Credit Card balance transfer is a technique used to transfer high-interest debts from one credit card issuer to another one which in comparison offers lower interest rates. This is frequently used as a way to save money on interest, also it makes it faster to reduce the debt burden.
When one makes use of credit card balance transfer facility, the bank to which the amount is being transferred pays the former credit card bank the complete amount and sets monthly payments for you to pay the debt at a much lower rate.

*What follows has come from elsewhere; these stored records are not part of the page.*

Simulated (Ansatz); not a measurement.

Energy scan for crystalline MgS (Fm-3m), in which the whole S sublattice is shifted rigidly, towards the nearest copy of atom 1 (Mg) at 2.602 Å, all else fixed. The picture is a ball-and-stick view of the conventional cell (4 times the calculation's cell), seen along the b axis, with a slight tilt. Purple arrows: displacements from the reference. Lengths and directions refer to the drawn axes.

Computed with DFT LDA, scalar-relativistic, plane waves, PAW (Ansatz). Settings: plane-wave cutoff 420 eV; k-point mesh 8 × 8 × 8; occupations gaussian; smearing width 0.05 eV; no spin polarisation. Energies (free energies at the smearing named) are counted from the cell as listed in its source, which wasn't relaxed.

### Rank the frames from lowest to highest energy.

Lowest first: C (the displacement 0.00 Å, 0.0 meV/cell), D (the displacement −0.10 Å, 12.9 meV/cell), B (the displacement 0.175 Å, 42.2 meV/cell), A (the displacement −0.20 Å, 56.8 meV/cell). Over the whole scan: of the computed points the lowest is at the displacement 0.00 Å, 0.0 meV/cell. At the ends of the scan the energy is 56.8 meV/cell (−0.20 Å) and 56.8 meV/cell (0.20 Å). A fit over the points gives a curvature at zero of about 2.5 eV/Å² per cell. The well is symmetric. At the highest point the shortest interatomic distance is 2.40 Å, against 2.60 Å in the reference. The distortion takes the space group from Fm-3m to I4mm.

There are many benefits to using credit card balance transfer facility and these are as follows:
You can consolidate many credit card payments from different cards through balance transfer to avoid forgetting about the payments. It is easier to remember and make one payment instead of many payments. This will save you any late payment charges that may be levied due to delayed payments.
Better Interest Rates
By making use of the balance transfer facility offered by many banks, you have an option to choose from a wide array of interest rates and choose the best rate being offered to you.
Better offers on Credit Cards
When you transfer your debt balance to another bank, you also sign up for that bank’s credit cards hence will be able to avail better offers from the credit card, which your present issuer may not be providing like no annual fees, extended grace period etc.
Extra time to pay off debt
Some companies also give you extra buffer time before you start paying the EMIs. This offers credit card holders time and temporary respite from the accumulated debt.
Some points to Remember:
1. Credit transfer is not repaying the loan
It is imperative to understand that you still need to pay the amount that you owe to your former credit card issuer, the only difference is that you will have to pay it at less interest. Hence, it is not a way of repaying rather a way to just get some extra time and lower interest rates to make the payments.
2. Few charges still might be levied
There are certain charges that are applicable, and you cannot escape them. When you transfer your credit card balance to another credit card issuer you may still need to pay these charges. The new issuer may offer you exceptional or promotional interest rates in the beginning, but they will certainly wear off after some time.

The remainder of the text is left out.